NVIDIA's New Open-Source MoE: One Line of Import, Fine-Tuning Accelerated by 3.7x

marsbitPublished on 2026-06-26Last updated on 2026-06-26

Abstract

NVIDIA has open-sourced NeMo AutoModel, a tool designed to significantly accelerate the fine-tuning of Mixture-of-Experts (MoE) large language models. By adding just one import line to existing code based on Hugging Face Transformers v5, users can achieve a 3.4x to 3.7x increase in training throughput and reduce GPU memory usage by 29% to 32% without altering their API. The key innovations include Expert Parallelism (EP) to distribute expert weights across GPUs, lowering memory pressure; DeepEP to fuse computation and communication; and TransformerEngine kernels for accelerated core operations. Benchmarks on models like Qwen3-30B-A3B show training throughput per GPU jumping from 3075 to 11340 tokens per second. The solution also enables the fine-tuning of very large models, such as the 550B parameter Nemotron 3 Ultra, which would exceed memory limits with the standard Transformers v5. Code and benchmarks are available on GitHub.

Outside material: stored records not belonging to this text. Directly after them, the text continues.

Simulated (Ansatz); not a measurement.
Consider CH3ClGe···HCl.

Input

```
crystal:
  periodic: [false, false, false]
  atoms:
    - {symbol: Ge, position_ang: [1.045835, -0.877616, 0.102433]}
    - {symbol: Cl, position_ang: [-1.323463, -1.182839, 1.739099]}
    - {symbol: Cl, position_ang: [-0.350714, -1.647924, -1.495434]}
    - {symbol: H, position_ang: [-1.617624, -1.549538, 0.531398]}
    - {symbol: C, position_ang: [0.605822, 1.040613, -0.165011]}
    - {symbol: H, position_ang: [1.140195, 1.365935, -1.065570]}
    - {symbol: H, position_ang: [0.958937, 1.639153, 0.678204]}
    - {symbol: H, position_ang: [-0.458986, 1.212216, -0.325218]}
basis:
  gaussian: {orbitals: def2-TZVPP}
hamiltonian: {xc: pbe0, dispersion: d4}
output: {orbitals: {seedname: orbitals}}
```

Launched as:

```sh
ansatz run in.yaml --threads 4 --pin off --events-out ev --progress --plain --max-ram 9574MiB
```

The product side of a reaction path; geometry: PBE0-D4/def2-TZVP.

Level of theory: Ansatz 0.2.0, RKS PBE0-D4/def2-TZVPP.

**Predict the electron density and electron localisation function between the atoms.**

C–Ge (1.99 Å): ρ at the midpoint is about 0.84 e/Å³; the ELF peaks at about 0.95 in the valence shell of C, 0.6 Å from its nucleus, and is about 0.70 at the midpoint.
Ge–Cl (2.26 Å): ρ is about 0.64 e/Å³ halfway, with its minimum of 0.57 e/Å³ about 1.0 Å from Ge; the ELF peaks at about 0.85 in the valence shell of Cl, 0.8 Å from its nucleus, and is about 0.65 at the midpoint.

One line of import, fine-tuning of MoE large models accelerated by 3.7x.

NVIDIA's latest research is now open source: NeMo AutoModel, designed specifically for large-scale building and fine-tuning of generative AI models.

Built on top of Hugging Face Transformers v5, NeMo AutoModel achieves faster fine-tuning of MoE models without changing the code API—just by adding one line of import.

Experiments show that, compared to the original Hugging Face Transformers v5, NVIDIA's NeMo AutoModel can achieve a 3.4-3.7x increase in training throughput and reduce GPU memory usage by 29%-32% during MoE fine-tuning.

On a single node with 8x H100 80GB GPUs, using Qwen3-30B-A3B as an example, NeMo AutoModel directly increased the TPS/GPU (tokens per second per GPU) from 3075 to 11340, achieving a 3.69x improvement.

Core Technology Explained

MoE has become the mainstream architecture for cutting-edge models, but MoE also introduces new challenges for efficient training:

Expert parallelism, communication fusion, kernel optimization... these complex engineering tasks require supporting infrastructure.

HuggingFace's Transformers v5 is currently a widely used "universal base" for MoE training. V5 enhanced native support for MoE, introducing MoE foundational capabilities such as expert backends, dynamic weight loading, and distributed execution.

This time, NVIDIA's approach is to build on the shoulders of predecessors, maintaining compatibility with the HuggingFace Transformers API, allowing users to achieve higher training throughput and lower memory usage in MoE fine-tuning without significant code changes.

Specifically, NeMo AutoModel adds Expert Parallelism (EP), DeepEP, and TransformerEngine on top of Transformers v5.

Expert Parallelism

Expert Parallelism technology is primarily used to reduce memory pressure.

EP distributes expert weights across multiple GPUs; each GPU no longer holds all expert parameters entirely, but only holds a portion of them.

For example, with ep_size=8 across 8 GPUs, expert weights are distributed across 8 GPUs, reducing the MoE memory footprint on each GPU to 1/8 of the original.

Experimental results show that for Qwen3, this technology can reduce peak memory from 68.2 GiB to 48.1 GiB, a 29% reduction.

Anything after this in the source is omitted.